The Adventurous Lectionary – Palm Sunday – April 9, 2017

The Adventurous Lectionary – Palm Sunday – April 9, 2017 April 1, 2017

The Adventurous Lectionary – Palm Sunday – April 9, 2017

Bruce G. Epperly
Psalm 118:1-2, 19-29
Philippians 2:5-11
Matthew 21:1-11

Palm Sunday straddles celebration and suffering. The crowds that shout “Hosanna” in great celebration soon will fade in the background to be replaced by “Crucify him.” Life is joy and celebration; it is also sorrow and grief, and a holistic faith must embrace both.

This year, our congregation will focus primarily on celebration. We will begin with joy. No passion readings till the very end of the service; just celebration with a hint of what is to come later in the week with the final hymn, “Were You There?” and a selection of the passion readings. The power of celebration during Holy Week has been underestimated. We need the waving palms, the “hosanna” shouts, and the joyful crowd to revive our spirits to warm our wintry spirits here in New England. In the tragic beauty of life, we will experience plenty of grief – the ambiguous Last Supper, the surprising betrayal, the violent cross, and the liminal uncertainty of Holy Saturday – before we experience the Joyful Resurrection of Jesus and ourselves. But, we need a sense of enduring joy to get us through the week and life’s most difficult moments.

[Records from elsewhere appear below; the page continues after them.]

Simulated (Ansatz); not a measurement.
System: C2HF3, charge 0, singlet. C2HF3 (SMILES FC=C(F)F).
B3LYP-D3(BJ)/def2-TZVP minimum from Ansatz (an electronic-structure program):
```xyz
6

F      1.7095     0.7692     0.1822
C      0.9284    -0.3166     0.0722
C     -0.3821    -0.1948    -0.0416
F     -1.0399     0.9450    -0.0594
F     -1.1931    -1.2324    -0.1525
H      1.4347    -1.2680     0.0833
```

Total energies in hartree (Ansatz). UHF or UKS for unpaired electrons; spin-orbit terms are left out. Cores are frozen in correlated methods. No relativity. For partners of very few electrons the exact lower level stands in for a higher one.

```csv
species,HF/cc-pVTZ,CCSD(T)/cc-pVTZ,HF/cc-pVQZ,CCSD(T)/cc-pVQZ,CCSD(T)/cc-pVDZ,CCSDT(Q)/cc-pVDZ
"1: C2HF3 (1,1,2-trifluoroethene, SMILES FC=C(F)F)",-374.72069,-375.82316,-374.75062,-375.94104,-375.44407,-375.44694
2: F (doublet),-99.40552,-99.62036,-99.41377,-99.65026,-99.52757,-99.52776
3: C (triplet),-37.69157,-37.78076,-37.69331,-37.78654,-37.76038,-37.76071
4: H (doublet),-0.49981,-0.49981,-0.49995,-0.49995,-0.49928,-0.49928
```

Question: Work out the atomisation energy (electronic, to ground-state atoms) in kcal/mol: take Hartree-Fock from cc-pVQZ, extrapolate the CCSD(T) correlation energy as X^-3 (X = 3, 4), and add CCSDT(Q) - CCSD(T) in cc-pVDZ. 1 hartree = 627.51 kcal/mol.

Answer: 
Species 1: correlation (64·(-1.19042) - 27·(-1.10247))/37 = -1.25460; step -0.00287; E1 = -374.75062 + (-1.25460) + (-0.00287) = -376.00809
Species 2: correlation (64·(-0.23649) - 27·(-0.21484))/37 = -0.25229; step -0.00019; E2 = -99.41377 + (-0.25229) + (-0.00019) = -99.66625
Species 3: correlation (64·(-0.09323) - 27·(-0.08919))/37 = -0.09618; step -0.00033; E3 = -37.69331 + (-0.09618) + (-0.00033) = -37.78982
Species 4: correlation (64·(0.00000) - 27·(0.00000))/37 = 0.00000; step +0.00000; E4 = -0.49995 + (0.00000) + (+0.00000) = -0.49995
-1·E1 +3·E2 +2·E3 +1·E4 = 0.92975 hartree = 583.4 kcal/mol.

“This is the day that God has made, let us rejoice and be glad in it” bursts forth from Psalm 118. Let’s sing, dance, and celebrate. God’s love endures forever. God gives us light and invites us to a festival of praise. With threat on the horizon, we can still dance, make music, and celebrate the Spirit that gives life.

We can celebrate because of God’s universal and intimate love. We can have the mind of Christ, but the Christ we celebrate is different from the rulers of the earth. Christ is no ruthless and domineering Caesar but a loving companion. He does not bully, tweet, name call, or bloviate. He rules from among us, embracing our mortality, feeling our pain, and rejoicing in our success. The “kenotic” (self-emptying) Christ is the celebrating Christ, living through every season of life. Christ is one of us and in his solidarity, we are healed and saved. Power is not unilateral, whether divine or human, but relational. Jesus saves us through solidarity not sovereignty. Every knee bows – yes, every knee! – in universal praise.

There is an implicit universalism in the Philippians passage: Paul’s readers would have contrasted the power of Caesar and the power of Christ. We bow to Caesar out of fear and threat of punishment: we bow to Christ out of love. Even those who turned away from Christ’s message are brought into the assembly, praising God for God’s amazing embodied love in Jesus the Christ. God’s power in Christ is the tender care that nothing is lost that can be saved (Alfred North Whitehead) and the poetry that transforms our mourning into dancing and a cross into creative transformation. Suffering, as Holy Week witnesses, is universal, but so is salvation and creative transformation. (For more on process theology, see Bruce Epperly, Process Theology: Embracing Adventure with God and Process Theology: A Guide for the Perplexed.)

The Palm Sunday Gospel reading reflects the triumph of another kind of power. No Roman legion, but a humble teacher on a donkey, symbol of peace and reconciliation. Caught up in the moment, the crowd can’t fully understand the countercultural spectacle they are witnessing. The crowd witnesses a God who has no enemies, makes no threats, destroys no cities, and damns no unbelievers. Such an amazing approach to life – and to understanding God – is too much for them to imagine. Indeed, it is impossible, and sadly many who witness Jesus’ joyful entry into Jerusalem may turn from adulation to abandonment, letting fear rather than love rule their hearts. Still, we can affirm “What Wondrous Love Is This” as testimony to love that embraces friend and enemy and citizen and stranger.

But, what would have happened if love won the day? What would have happened if the people rose up in love rather than fear? What would have happened if the leaders embraced wonder rather than worry, and embraced a new spiritual vision rather dead institutional power? We will never know, because neither they nor we have ever tried to live out the radical vision of a resurrection that does not require death! What would happen to the church if it chose love over power and challenged the powers and principalities to care for the least of these, first, and place planetary well-being and unborn generations ahead of short term profits? This is a different kind of resurrection that restores us with every breath and every action, energizing us to be born anew each moment of the day.

But, there is a cross and an uncertain future on the horizon, hidden momentarily by hosannas. Still, Palm Sunday is the prelude: it anticipates another kind of celebration, the resurrection of the Crucified One and an Empty Tomb and an Open Future.

So shout “hosanna.” Don’t let your Hallelujahs be muted, but full bodied. Christ is alive and invites us to sing songs of praise even the tragic beauty of our own lives and national context.